The fine line between outsourcing and the unlawful loaning of workers: precautions and recommendations
Against the backdrop of the current financial crisis, one of the most useful ways of optimizing business costs is, without doubt, the “outsourcing” or externalization of certain manufacturing or production processes, enabling companies to downsize their workforces and slash overheads, thus boosting company profits. Moreover, and no less importantly, outsourcing allows for greater specialization both by the company farming out the service, which can therefore devote its resources to its core business, and by the service provider, yielding efficiencies and synergies by optimizing production processes.
Particular care must, however, be taken when it comes to embarking on an arrangement of this kind (a perfectly legitimate one ever since Spanish legislation opened up the possibility of outsourcing both processes specific to a company’s core business and those that are not) since, in certain cases, above all those in which the outsourced activity forms part of a company’s own manufacturing or production process, there may be a risk of the company falling foul of a situation in which an unlawful loaning of workers occurs.

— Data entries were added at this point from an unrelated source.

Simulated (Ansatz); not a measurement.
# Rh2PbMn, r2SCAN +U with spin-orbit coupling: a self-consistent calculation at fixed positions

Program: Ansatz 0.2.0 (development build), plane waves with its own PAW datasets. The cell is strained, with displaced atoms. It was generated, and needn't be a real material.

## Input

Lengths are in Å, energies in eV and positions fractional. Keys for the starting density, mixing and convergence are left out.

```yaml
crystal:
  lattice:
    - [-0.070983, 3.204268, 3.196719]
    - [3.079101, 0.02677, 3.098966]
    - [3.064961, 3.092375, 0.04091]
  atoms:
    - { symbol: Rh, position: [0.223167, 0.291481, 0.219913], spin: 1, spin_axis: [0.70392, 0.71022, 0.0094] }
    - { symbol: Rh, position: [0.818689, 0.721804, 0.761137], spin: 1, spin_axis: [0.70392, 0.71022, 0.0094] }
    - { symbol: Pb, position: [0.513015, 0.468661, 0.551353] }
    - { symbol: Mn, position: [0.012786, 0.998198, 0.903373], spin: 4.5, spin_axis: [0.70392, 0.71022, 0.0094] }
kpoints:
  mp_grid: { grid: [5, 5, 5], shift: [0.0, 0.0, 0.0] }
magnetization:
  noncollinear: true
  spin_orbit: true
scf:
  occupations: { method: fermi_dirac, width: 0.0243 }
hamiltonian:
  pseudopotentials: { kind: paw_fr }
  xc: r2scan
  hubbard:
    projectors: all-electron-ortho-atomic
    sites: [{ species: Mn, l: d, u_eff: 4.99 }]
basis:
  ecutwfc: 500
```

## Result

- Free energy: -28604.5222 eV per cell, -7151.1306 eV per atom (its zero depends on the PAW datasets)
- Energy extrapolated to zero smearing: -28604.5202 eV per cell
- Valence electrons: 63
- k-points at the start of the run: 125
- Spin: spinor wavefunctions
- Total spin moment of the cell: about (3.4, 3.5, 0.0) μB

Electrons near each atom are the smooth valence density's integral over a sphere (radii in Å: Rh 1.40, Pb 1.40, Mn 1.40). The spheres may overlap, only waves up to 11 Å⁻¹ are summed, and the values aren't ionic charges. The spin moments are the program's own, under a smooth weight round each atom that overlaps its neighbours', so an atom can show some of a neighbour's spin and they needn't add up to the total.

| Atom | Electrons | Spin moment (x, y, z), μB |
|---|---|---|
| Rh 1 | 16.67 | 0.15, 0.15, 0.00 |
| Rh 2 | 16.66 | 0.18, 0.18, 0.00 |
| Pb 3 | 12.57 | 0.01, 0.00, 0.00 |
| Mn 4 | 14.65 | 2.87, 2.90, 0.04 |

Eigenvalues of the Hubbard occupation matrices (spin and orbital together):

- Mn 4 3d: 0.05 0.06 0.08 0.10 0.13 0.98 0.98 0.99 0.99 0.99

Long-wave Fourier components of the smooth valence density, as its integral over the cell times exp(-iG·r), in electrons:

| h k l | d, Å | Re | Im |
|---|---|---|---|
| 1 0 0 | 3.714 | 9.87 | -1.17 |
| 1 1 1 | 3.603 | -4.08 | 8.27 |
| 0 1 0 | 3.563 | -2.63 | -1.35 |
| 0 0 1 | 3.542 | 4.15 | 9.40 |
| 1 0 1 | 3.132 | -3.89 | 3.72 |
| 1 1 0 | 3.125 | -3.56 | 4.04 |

In a nutshell, an unlawful loaning of workers can be said to arise where the principal outsourcing part of its business manages the work done by the contractor’s workers, acting as their real employer, while the contractor merely supplies the manpower.
In order to avoid falling into this trap, the best course of action is to set in place a structure in which the roles of the principal and of the contractor to whom part of its business is outsourced are perfectly defined, so that at no time does the former play any part in the control or management of the latter’s employees. To this end, it is always a good idea for each company to designate a coordinator to act as the sole go-between for conveying orders and instructions under the relationship established, thereby avoiding any direct contact between the principal and the contractor’s workers. Moreover, the key always lies in engaging the services of competent companies with experience of the industry and the activity outsourced, as well as in the field of business and service outsourcing.